Miami Beach resident Carlos Cordeiro, who immigrated to the United States at age 15 with his widowed Colombian mother and three siblings, was elected president of U.S. Soccer on Saturday during the soccer federation’s Annual General Meeting in Orlando.
He is the first Hispanic ever elected to the role.
Cordeiro, 61, replaces Sunil Gulati, who had been at the helm of the federation for the past 12 years.
“Thank you to those of you who have supported me today,” Cordeiro said. “This is incredibly humbling. I want to thank all the candidates for a stirring campaign. I’d like to thank Sunil and our board for their tireless service. To those of you who didn’t vote for me, I’m going to work to earn your support and trust over the next four years. I promise I will work for all of you to bring us together as one soccer community. Thank you very much.”
Cordeiro will serve a four-year term. He won in the third round of a contentious election with an eight-candidate field that also included Paul Caligiuri, Kathy Carter, Steve Gans, Kyle Martino, Hope Solo, Michael Winograd and Eric Wynalda. He got 68.6 percent of the votes in the third round, followed by Kathy Carter (10.6 percent), Kyle Martino (10.6), Eric Wynalda (8.9) and Hope Solo (1.4).
It was the first contested election since 1998. He takes over at a time when the organization faces major challenges in the wake of the U.S. men’s national team failing to qualify for the 2018 World Cup. Cordeiro vowed to help bring the 2026 World Cup to the United States, Canada and Mexico; to lower the costs of youth soccer to make it more accessible to underrepresented kids; to significantly increase U.S. Soccer budget; and to make the governance of the federation more transparent and inclusive.
Cordeiro is a graduate of Miami Beach High, Harvard College and Harvard Business School. He spent 30 years as a business executive with experience in international finance. He became a partner at Goldman Sachs in the early 1990s and was later appointed Vice Chairman-Asia. He advised governments such as Nelson Mandela’s post-apartheid South Africa, global corporations, and financial institutions including the World Bank.
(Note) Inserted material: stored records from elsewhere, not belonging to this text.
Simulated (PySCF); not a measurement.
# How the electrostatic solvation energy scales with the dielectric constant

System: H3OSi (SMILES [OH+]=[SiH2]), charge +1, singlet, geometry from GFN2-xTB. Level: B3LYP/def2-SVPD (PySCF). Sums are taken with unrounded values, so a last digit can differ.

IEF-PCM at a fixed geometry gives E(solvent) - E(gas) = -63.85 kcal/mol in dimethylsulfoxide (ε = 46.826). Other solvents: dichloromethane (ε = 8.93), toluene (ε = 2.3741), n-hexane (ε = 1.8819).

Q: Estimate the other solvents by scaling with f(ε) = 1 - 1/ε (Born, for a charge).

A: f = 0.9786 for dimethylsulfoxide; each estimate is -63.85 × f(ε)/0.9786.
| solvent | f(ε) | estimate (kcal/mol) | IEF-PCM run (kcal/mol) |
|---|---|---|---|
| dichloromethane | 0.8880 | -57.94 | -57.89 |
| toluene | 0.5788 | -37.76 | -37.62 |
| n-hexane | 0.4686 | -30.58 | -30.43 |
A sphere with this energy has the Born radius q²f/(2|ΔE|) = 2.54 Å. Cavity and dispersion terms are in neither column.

He has served in various roles with U.S. soccer since 2007 and in 2016 was named vice president.
After the election, Solo said: “From day one, we knew it was going to be very difficult to overthrow the establishment. We knew they were going to be the top two candidates. We moved the needle forward. Change doesn’t happen overnight, but we’re here to stay. We’re here to push the game forward and use our voices.”
Wynalda added: “We started a conversation. At times, this has looked like a fight. The fight stops now. And not until we stop fighting with each other and start fighting together are we going to be a soccer nation and are we going to be able to achieve and realize our potential.”